ReceiptManager / receipt-parser-legacy

A supermarket receipt parser written in Python using tesseract OCR

Home Page:https://tech.trivago.com/2015/10/06/python_receipt_parser/

Geek Repo:Geek Repo

Github PK Tool:Github PK Tool

make docker-run

schancee opened this issue · comments

Hi,

When I run "make docker-run", I get the following error:
"Removing tmp folder
pipenv run python -m parser
Traceback (most recent call last):
File "/usr/local/lib/python3.8/runpy.py", line 193, in _run_module_as_main
return _run_code(code, main_globals, None,
File "/usr/local/lib/python3.8/runpy.py", line 86, in _run_code
exec(code, run_globals)
File "/usr/src/app/parser/main.py", line 11, in
main()
File "/usr/src/app/parser/main.py", line 6, in main
stats = parser.ocr_receipts(config, receipt_files)
File "/usr/src/app/parser/parser.py", line 125, in ocr_receipts
receipt = Receipt(config, receipt.readlines())
File "/usr/src/app/parser/receipt.py", line 40, in init
self.parse()
File "/usr/src/app/parser/receipt.py", line 62, in parse
self.date = self.parse_date()
File "/usr/src/app/parser/receipt.py", line 94, in parse_date
dateutil.parser.parse(date_str)
File "/root/.local/share/virtualenvs/app-lp47FrbD/lib/python3.8/site-packages/dateutil/parser/_parser.py", line 1374, in parse
return DEFAULTPARSER.parse(timestr, **kwargs)
File "/root/.local/share/virtualenvs/app-lp47FrbD/lib/python3.8/site-packages/dateutil/parser/_parser.py", line 649, in parse
raise ParserError("Unknown string format: %s", timestr)
dateutil.parser._parser.ParserError: Unknown string format: 06.06. 2015
Text, Market, Date, Sum
rewe
1.0 REWE
data/txt/IMG0001.jpg.out.txt.txt REWE 04.12.2014 0.99
kaiser's tengelmanrı gmbh
0.8 Kaiser's
data/txt/IMG0006.jpg.out.txt.txt Kaiser's 31.08.2015 15.95
dm dm-drogerie markt
0.8 Drogerie
data/txt/IMG0008.jpg.out.txt.txt Drogerie 11.12.2014 5.85
penny h-milch
1.0 Penny
make: *** [Makefile:7: parse] Error 1
Makefile:22: recipe for target 'docker-run' failed
make: *** [docker-run] Error 2
"
Any ideas what the problem could be?

Look at what triggered the error:

raise ParserError("Unknown string format: %s", timestr) dateutil.parser._parser.ParserError: Unknown string format: 06.06. 2015

This suggests that regexp for capturing dates inside the config.yml cannot match what it got from performing OCR for: "06.06. 2015".

From config.yml:
# Matches dates like 19.08.15 and 19. 08. 2015 date_format: '.*?(?P<date>(\d{2,4}(\.\s?|[^a-zA-Z\d])\d{2}(\.\s?|[^a-zA-Z\d])(20)?1[3-6]))\s+'

Including that case in the regexp above should solve it.
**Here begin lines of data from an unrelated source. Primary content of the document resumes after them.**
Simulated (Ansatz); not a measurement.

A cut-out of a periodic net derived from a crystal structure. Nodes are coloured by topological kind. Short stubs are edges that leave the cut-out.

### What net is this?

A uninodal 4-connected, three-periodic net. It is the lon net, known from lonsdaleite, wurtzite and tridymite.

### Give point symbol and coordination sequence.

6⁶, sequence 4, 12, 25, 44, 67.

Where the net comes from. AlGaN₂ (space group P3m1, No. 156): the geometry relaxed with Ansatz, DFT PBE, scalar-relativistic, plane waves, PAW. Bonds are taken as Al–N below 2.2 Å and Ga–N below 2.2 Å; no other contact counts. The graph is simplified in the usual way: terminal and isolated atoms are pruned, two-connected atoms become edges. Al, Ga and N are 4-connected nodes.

I didn't look at the code in reciept.py and objectview.py so there could also be a problem there.

Yeah, I think it's what @mostlyfabulous already mentioned. The regex in the config would have to be expanded to support the format (06.06. 2015). Closing this to keep the issue tracker clean.